With a normal fetch. We actually *wanted* things like force updates
and ref deletions to propagate, because we have not just Gitolite's
checks but our own checks on the servers, and wanted that to be
considered the authenticated source. Besides just daily use and
preventing cruft, we wanted to ensure that such actions propagated so
that if a branch was removed because it contained personal
information, accidental commits, or a security issue (for instance)
that the branch was removed on the anongits too, within a timely
fashion.

> I think the --mirror thing is a red herring. It should not be changing
> the transport used, and that is the part of git that is expected to
> catch such corruption.
>
> But I haven't seen exactly what the corruption is, nor exactly what
> commands they used to clone. I've invited the blog author to give more
> details in this thread.

The syncing was performed via a clone with git clone --mirror (and a
git:// URL) and updates with git remote update.

So I should mention that my experiments after the fact were using
local paths, but with --no-hardlinks. If you're saying that the
transport is where corruption is supposed to be caught, then it's
possible that we shouldn't see corruption propagate on an initial
mirror clone across git://, and that something else was responsible
for the trouble we saw with the repositories that got cloned
after-the-fact. But then I'd argue that this is non-obvious. In
particular, when using --no-hardlinks, I wouldn't expect that behavior
to be different with a straight path and with file://.

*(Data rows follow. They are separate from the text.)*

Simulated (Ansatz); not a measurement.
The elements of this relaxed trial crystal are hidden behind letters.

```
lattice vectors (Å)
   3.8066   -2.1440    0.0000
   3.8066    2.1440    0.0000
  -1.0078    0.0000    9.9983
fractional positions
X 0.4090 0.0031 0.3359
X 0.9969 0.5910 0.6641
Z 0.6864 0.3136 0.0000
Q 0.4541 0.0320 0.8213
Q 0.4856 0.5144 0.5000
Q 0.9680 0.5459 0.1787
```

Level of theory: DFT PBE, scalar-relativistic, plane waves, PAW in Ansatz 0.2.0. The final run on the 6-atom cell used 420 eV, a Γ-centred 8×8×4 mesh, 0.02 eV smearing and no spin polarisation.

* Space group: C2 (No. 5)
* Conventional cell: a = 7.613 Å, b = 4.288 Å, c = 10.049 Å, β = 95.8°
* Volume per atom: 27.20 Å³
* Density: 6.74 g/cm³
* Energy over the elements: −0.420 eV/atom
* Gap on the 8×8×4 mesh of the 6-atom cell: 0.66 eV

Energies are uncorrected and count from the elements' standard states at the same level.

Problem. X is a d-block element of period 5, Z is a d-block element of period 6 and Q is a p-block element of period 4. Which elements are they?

Something else: apparently one of my statements prompted joeyh to
think about potential issues with backing up live git repos
(http://joeyh.name/blog/entry/difficulties_in_backing_up_live_git_repositories/).
Looking at that post made me realize that, when we were doing our
initial thinking about the system three years ago, we made an
assumption that, in fact, taking a .tar.gz of a repo as it's in the
process of being written to or garbage collected or repacked could be
problematic. This isn't a totally baseless assumption, as I once had a
git repository that I was in the process of updating when I had a
sudden power outage that suffered corruption. (It could totally have
been the filesystem, of course, although it was a journaled file
system.)

So, we decided to use Git's built-in capabilities of consistency
checking to our advantage (with, as it turns out, a flaw in our
implementation). But the question remains: are we wrong about thinking
that rsyncing or tar.gz live repositories in the middle of being
pushed to/gc'd/repacked could result in a bogus backup?